Eddie Butler 

England must trust themselves and go for a homegrown coach

To coach England you must know the culture and how the club game works – so Rob Baxter and Mike Ford must be serious candidates to replace Stuart Lancaster
  
  

Rob Baxter
Rob Baxter, the Exeter head coach, was an assistant to Stuart Lancaster on the England tour to Argentina in 2013. Photograph: JMP/Rex Shutterstock

The Rugby Football Union’s review of England’s World Cup rolls on, spitting out its victims and culprits. It’s like some giant maul from the 1970s, an apparently harmless agglomeration of bodies – heads down, arses up – until somebody reels out of it, clutching whichever part of his anatomy has been bitten, gouged or snatched. Sam Burgess has staggered away, Stuart Lancaster has been ejected and Mike Brown has said he’s at a loss to know whom he can trust any more.

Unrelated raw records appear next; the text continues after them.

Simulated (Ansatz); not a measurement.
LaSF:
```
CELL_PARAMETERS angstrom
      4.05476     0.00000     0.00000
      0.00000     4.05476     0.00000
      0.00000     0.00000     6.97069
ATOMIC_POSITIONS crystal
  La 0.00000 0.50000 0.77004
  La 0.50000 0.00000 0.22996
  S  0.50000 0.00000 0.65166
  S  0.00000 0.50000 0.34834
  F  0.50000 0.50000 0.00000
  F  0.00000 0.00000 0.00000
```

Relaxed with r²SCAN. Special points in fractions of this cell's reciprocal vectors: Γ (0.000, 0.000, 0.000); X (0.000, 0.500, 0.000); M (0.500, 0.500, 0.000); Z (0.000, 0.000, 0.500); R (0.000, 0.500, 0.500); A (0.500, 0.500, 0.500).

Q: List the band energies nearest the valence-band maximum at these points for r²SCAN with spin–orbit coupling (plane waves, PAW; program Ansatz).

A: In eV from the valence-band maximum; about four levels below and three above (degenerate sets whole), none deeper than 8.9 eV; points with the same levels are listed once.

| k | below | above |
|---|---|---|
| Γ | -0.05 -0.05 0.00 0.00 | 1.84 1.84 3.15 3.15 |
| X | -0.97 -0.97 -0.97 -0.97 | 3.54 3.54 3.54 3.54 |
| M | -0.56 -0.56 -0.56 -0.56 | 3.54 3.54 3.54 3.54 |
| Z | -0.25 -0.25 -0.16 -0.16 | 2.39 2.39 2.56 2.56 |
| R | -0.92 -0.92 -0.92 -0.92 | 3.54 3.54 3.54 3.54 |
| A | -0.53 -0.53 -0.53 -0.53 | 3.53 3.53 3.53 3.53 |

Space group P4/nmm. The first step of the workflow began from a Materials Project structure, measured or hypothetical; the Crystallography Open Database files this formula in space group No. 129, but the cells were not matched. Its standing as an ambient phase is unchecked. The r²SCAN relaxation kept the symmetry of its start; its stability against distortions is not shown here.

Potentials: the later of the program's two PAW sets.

The England full-back is well known for being a candid and emotional character, and we should all express our gratitude to him for being so, but the moment you go public on the matter of breakdown in the esprit de corps, it’s likely that more than a few of your team-mates are going to feel they can no longer trust you.

How can you trust somebody that does not trust? His intervention may have been more of a crowbar in the wound than a butterfly stitch.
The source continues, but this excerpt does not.